On Tue, Nov 24, 2009 at 2:10 PM, Thadeus Burgess <thade...@thadeusb.com>wrote:

> Why can't it just be 'en'?
>

It probably could....  I just checked the request environment in a "new
install" browser I've never used ("Konquerer on Ubuntu) and web2py is
picking up
http_accept_language=['en-US', 'en']

So if a client had  ['en-UK', 'en'],  if no translation file for en-uk.py
existed, it would "pick up" the en, and deliver in the site / apps
internally encoded strings (which would be appropriate).

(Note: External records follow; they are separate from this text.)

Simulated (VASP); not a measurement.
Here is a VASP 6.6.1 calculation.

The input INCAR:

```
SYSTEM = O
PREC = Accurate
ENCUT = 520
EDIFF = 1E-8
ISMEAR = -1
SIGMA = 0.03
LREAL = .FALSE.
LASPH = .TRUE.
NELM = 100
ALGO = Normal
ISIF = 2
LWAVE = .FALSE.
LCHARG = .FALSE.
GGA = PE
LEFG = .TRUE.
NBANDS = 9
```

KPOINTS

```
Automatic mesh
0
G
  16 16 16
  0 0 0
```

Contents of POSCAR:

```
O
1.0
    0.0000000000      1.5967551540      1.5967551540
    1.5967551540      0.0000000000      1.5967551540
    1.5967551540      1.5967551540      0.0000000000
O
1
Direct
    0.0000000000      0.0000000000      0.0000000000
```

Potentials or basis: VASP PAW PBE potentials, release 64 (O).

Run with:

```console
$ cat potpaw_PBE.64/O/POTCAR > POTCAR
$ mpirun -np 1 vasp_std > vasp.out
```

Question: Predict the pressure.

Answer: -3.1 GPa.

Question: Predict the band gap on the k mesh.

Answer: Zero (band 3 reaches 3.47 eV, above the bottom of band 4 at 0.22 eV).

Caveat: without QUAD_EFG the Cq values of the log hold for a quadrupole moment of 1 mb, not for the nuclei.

If this is consistent, that the ordering from a client is first
country-specific, then country-agnostic, then this would probably be
reasonable.  The only downside:  if I complained (from UK for example)
about "color" being misspelled (if I think it should be "colour"), then the
app is not being explicit enough about what it says it's servering.

Having said that, I am now convinced (pretty well) that 'en' should not be
part of the gluon/languages initialization. I think it should be explicit,
and only one language  - the more specific declaration, not the broader one.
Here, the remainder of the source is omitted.